A more nuanced and rigorous examination of decision-making processes—and the potential roles of data within them—reveals precisely where and how data should play a role:
We must (a) decompose the broad idea of “decision-making” into a taxonomy, and (b) question —at each level—whether data should “drive” the decision or influence it in another manner.
Doing so, it becomes clear that the issues data-culture critics raise do not stem from data’s use in day-to-day decisions per se; rather, those problems result from corporate leaders’ abdication of their human responsibilities to articulate a vision and establish values for their organizations. And it becomes equally obvious that the data proponents’ frustrations are not the inevitable result of the mere presence of human instinct and emotion anywhere in an organization, but rather their influence on practical and tactical decision-making.
Organizations naturally vary, but we can safely assert two absolutes:
No organization should be totally data-driven.
Every organization should be at least somewhat data-informed.
And the relative aptitudes of data and humanity are not just compatible but in fact perfectly complementary:
Leaders answer the question “why are we here?” through vision and values.
Data informs the subsequent decisions around “where to go” / “what to do” next.
“Driven” has many definitions and connotations. But today, the most natural interpretation of the word “drive” is likely the act of operating a car to get somewhere.
Let’s consider the role of data in that kind of driving.
When you drive a car, as a human, data plays an important role. Looking for examples of “data” while driving, the most obvious feed is probably the dashboard, which tells you how much fuel/battery power remains, and how fast you’re going.
Many modern drivers also see the data presented by their GPS device or software (e.g. Google or Apple Maps telling them how far until the next turn).
And the windshield lets a driver read street signs, speed limits, and the locations and trajectories of other vehicles. While those inputs might not feel like “data” to us humans, the representations thereof that would guide the AI driver of an “autonomous vehicle” are canonical instances of data.
So driving without any data (no dashboard, no GPS, and no windshield) would not only be very inefficient but downright dangerous. Even if you didn’t crash immediately, you’d never get where you wanted to go.
However, I don’t think anyone would say that the data is actually doing the driving. The car is not data-driven; it is (obviously if somewhat tautologically) driver-driven.
Let’s consider the key thing the data cannot do, even in a “self-driving” car. Data and algorithms cannot decide where to go, however brilliantly they might be able to figure out how to get any specified destination.

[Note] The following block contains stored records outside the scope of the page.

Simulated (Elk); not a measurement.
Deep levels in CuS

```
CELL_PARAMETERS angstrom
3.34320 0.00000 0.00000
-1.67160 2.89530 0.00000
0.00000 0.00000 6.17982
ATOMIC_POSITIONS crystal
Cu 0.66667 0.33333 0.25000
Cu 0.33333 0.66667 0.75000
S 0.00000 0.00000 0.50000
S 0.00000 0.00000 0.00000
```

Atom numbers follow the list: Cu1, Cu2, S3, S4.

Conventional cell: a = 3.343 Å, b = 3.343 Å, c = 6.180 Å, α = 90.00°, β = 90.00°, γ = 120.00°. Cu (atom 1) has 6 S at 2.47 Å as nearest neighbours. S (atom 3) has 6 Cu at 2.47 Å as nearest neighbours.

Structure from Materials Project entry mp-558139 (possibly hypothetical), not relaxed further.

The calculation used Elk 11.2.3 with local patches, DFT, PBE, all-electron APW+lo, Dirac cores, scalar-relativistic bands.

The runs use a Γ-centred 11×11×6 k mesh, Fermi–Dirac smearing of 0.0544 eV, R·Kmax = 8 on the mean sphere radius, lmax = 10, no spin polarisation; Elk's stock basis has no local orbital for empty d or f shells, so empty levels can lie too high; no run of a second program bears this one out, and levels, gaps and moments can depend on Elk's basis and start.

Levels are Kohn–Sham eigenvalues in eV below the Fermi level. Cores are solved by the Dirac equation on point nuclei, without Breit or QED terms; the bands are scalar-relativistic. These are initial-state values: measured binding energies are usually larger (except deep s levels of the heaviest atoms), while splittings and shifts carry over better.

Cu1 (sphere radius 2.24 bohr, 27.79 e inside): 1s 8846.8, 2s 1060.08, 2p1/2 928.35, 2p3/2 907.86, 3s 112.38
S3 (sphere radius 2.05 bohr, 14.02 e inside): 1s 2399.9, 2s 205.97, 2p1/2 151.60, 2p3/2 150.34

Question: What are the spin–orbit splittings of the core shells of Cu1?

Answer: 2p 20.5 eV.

And why can’t an algorithm—no matter how sophisticated, no matter how large the dataset on which it is trained—decide where to go? Because it has no reason to go anywhere.
The most fundamental differentiated capability of the human mind in the context of driving is purpose. You, uniquely, can figure out where you want to go because you know why you’re trying to travel in the first place.
Every move you make requires making a series of decisions, in a particular order. To take an example, starting at the end, you might:
3. turn right at the next stoplight
2. in order to get to the store at the intersection of 1st & Main
1. in order to buy a card & flowers for your friends hosting dinner later (in order to show your appreciation and affection)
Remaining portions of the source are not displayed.